Thailand/UAE/UK, 2005
Six classmates from business school vacationed in Thailand. On the return flight from Bangkok to Gatwick, the plane started to descend 3 hours into a 5-hour flight. We were told that this was a scheduled refuel stop. For a direct flight, this seemed out of the ordinary, but I suppose there was no claim that this is a non-stop flight. Slight technicality in terminology between direct and non-stop!
After sitting on the runway for a couple hours when we should have landed back in London by now, we were asked to deplane in order to refuel safely. Upon exiting the ramp, we were given a playing card, e.g. queen of diamonds or king of hearts, as a re-boarding pass. Shortly after we re-boarded moments later, I dozed off but was half-awakened when the plane began to accelerate on the runway. All of a sudden, I heard screaming from the cabin behind us. I still remember distinctly to this day that when I turned around to see what's happening in the back, everything happened in slow motion: the flight attendant running down the aisle, reached for the phone and yelled, "STOP THE PLANE, STOP THE PLANE!" Our bodies charged forward as the plane braked and screeched to a stop.
We were going to be spending a night in Sharjah. When we exited the airport, the custom officers took all our passports since we didn't have visa to be in the country. We weren't given any instruction so we kept a lookout at the hotel for the bus that would take us back to the airport at any moments' notice. Meanwhile, we only had a $10 US dollar bill to use for food/water between the six of us because we were living in London at the time and had British Pounds on us but only local currency or US dollar were accepted there. We survived the night with little food and water.

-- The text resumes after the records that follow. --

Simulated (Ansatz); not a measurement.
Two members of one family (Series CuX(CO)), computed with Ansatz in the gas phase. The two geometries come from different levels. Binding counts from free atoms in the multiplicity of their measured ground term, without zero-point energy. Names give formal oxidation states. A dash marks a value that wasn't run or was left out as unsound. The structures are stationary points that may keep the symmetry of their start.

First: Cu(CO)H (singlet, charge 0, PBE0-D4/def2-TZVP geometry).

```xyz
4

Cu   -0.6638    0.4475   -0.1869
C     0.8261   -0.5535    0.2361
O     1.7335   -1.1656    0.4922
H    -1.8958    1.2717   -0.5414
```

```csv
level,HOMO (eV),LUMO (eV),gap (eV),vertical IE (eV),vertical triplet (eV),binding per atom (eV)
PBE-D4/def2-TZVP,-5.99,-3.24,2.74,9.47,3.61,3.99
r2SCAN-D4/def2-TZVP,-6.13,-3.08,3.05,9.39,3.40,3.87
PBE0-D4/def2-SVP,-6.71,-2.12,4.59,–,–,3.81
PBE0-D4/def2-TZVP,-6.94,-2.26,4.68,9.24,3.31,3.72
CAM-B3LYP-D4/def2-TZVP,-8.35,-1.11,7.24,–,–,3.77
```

The next morning, back at the airport, the British Embassy representatives were there. They advised the passengers not to get back on the plane because they believe the plane is unsafe. Our first option was to take a 40-min bus to Dubai and purchase a British Airways ticket, take the 40-min bus back to Sharjah and show the physical ticket along with your embassy representative to get our passports back, then take another 40-min bus back to Dubai and fly out from there. Option two was to wait for the next flight coming through and some of the passengers can get on that flight based on availability with priorities given to children and elderlies. Given we were six healthy twenty-something year olds, we ruled the second option out. The last option was to get back on our original flight.
Amongst ourselves, we acknowledged that we would all make our own individual choices. No groupthink. The first one of us to decide to get on the original plane had an Indian passport, so he wasn't going to bet on when or if his embassy will arrive. I went next based on the logic that the pilots aren't on suicide missions so should be safe. One by one, we all got back on the plane. Turned out most of the rest of the passengers chose one of the other two options because it went from a full flight to each of us having a whole row of seats.
When we finally landed safely in Gatwick a day later than scheduled, the airport was buzzing with heavy security guards and news reporters. Even our cab driver had been following the development of the story. What we didn't know yet then was the same plane had another mechanical issue in the air the next day, and was turned around and grounded indefinitely. Moreover, the next plane from option two also had mechanical issue in Sharjah so even more passengers were stranded there. The newspaper called the planes "the flying coffins" and the airline was banned from flying in the EU space.
That's one of my most memorable travel tales. What's yours?